‘We’ve reached our tipping point and we’re not afraid to say it. We’re not afraid to be dismissed, or belittled, or laughed at anymore, because there are too many of us. There’s no silencing someone who has tens of thousands of others standing right behind them. We can’t be silenced when we’re all saying the same thing.’
I wanted to start with that quote because this is the saddest book I’ve ever read, the saddest I’m ever likely to. Yet it’s uplifting too, funny in places and genuinely heart-warming and this, I think is one of its strengths. I confess that I struggle to find sensible words to describe the experience. Let me start with this. This is not based on a true story. This is not a glossed, glamoured, airbrushed, Hollywood-dipped impersonation of a true story. This is a conglomeration of many, many true experiences. These are the lives, day to day – day to day – of women. People you know. Your daughter your sister your mother your grandmother your wife your girlfriend your friend.

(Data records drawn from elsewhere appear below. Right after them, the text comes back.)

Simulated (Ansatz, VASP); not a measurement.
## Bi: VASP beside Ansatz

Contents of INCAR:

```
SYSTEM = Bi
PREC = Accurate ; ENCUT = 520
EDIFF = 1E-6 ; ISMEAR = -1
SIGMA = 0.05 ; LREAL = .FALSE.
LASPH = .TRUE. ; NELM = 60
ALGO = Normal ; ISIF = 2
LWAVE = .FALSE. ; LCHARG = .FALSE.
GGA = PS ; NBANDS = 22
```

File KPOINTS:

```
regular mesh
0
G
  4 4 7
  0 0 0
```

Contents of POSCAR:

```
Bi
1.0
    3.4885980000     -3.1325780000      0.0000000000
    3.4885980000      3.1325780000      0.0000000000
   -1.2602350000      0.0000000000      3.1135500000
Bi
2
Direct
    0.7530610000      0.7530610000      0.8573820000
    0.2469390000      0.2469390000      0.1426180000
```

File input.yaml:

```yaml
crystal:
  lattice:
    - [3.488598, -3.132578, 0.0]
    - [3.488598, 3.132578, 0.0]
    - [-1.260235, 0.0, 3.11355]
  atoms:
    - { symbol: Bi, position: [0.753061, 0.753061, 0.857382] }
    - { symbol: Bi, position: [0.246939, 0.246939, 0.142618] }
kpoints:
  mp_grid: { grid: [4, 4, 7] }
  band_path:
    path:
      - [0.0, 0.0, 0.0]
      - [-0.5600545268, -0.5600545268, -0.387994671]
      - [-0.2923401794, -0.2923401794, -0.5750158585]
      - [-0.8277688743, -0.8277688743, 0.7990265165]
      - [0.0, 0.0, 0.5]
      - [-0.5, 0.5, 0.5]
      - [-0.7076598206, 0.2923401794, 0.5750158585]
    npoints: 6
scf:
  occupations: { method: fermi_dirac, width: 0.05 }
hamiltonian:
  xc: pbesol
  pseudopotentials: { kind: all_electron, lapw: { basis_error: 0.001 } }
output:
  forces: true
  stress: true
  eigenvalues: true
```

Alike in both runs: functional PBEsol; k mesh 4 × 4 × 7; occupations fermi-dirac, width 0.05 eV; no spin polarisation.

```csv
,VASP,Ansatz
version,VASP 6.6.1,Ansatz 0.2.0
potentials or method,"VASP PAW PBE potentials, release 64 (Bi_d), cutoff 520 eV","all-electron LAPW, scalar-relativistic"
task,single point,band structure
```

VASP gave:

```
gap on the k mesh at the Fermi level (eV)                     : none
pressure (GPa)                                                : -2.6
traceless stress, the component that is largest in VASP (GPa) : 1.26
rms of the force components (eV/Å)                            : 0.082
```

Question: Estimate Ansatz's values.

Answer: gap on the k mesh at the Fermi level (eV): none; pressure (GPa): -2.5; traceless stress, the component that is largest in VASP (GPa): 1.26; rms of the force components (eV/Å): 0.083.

It’s taken me a while to get through it. This is not a quality issue. The book is very well presented and the writing (technically speaking) is easy to read. It’s what it actually says that’s not so easy. It’s the fact that it’s so unremitting. My teeth still ache a little. The extent of what women go through, daily, is astounding. As if that weren’t enough, it’s how that treatment is perceived that is truly unforgiveable. And just how early it begins. Do you have children in Primary school? Then there’s a fair chance they’ve heard rape jokes. Jokes about rape. Along with #everydaysexism and #shoutingback perhaps we should also have #rapeisnotfunny. Ask your kids what jokes they hear at school. Teach them that it’s okay to say ‘that’s not funny’.
This is not a book solely for women. There is nothing restrictive here. More men should read this book. For every man that does there’s a good chance that’s going to be one less exacerbating this situation. Men should tell their friends to read this book. Men should tell their friends to look at the timeline for @everydaysexism. If they feel the need to dismiss it tell them it could be their relation, their friend sending that tweet in. Make it personal. Tell your women friends too. All of them – mums, wives, girlfriends, daughters, sisters. It’s highly probably they will identify with this book’s message. And in so doing you may well offer them one of the most important gifts you can – awareness. Awareness that they are not the problem, that it’s not their fault, that they are right to challenge it and that there are ways to do so safely.
Laura Bates, thank you. Thank you for persevering despite all you’ve seen and heard. Thank you for offering us all a way to see what’s in front of us. Thank you for opening our eyes.